A common secondary goal of FI for some people is to have those savings invested and generating income to eventually Retire Early (RE, put together makes FI/RE). How big of an investment portfolio do you need to retire? What is now known as the Trinity Study, analyzed the historic US Stock and Bonds Market. It indicated that (in short) if you have a withdrawal rate of 4% of your investments annually, you would have had a 96% chance to not run out of money during a 30 year period. For easy math, this means you would be required to save 25x the amount that you would want to spend each year. There are different versions of FI/RE depending on the amount of income you require to retire Lean FI/RE is retiring early on a low income and focuses on frugality. Fat FI/RE is the opposite, and focuses on working extra years to have an income that can afford more luxuries. Barista FI/RE is another version that focuses on retiring early from your main job, but still working a more enjoyable or part time job for less money afterwards. It is much better working because you want to, not because you have to!

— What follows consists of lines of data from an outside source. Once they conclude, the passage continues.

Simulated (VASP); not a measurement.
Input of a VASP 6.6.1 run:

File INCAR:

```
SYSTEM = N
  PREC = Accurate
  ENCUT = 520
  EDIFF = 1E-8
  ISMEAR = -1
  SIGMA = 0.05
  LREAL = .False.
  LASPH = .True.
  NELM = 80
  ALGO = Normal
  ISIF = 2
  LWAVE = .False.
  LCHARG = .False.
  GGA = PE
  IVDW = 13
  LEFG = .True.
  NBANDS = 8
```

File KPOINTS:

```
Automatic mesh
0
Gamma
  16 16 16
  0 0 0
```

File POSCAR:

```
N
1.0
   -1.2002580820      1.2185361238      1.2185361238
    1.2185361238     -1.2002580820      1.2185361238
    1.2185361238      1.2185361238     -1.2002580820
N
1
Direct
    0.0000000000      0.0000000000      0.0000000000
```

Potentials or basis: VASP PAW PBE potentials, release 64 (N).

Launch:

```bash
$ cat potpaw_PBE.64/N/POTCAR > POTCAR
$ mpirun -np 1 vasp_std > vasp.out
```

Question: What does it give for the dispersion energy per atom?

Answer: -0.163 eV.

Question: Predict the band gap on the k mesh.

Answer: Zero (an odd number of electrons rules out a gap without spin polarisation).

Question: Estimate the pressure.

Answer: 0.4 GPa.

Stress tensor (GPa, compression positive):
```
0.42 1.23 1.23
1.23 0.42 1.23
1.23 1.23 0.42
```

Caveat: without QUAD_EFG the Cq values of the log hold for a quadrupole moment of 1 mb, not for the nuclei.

The Trinity Study is a paper written in 1998 that attempted to determine a “safe withdrawal rate” for stock containing retirement portfolios. Success was based on whether or not the portfolio lasted for the desired period, and the retiree did not end up bankrupt. Failure, according to the study, is if the portfolio is exhausted before the end of the desired period. The desired period was 30 years, with annual rolling starts, covering from 1925-1995. The study concluded that a 4% withdrawal rate or lower would very likely end with a portfolio success. This resulted in the “4% withdrawal rate rule of thumb”. The 4% is calculated by the balance of the portfolio in the first year, and is not recalculated annually. However, the withdrawal size increases/decreases with inflation/deflation. An updated analysis on historic US Stock & Bonds indexes similar to the Trinity Study came to a similar result. This analysis covered from 1925-2017. A chart for the results is pictured on the right. To simplify it, the 4% withdrawal rule is still applicable for most mixes of stocks/bonds. Critics of the Trinity Study point out two faults. One, the inability to predict the future of the stock market based on past results and that basing a retirement plan on a volatile investment strategy is risky. Two, in a plan like this, any major unexpected expenses (that result in higher than planned spending) can drastically influence the portfolio’s results. Especially if this emergency occurs in the earlier years. Gordon Pye suggests a “Retrenchment Rule”. This means calculating a new (lower) withdrawal rate when the risk of failure (exhausting your portfolio) becomes too high with the current withdrawal rate compared to the current size of your portfolio.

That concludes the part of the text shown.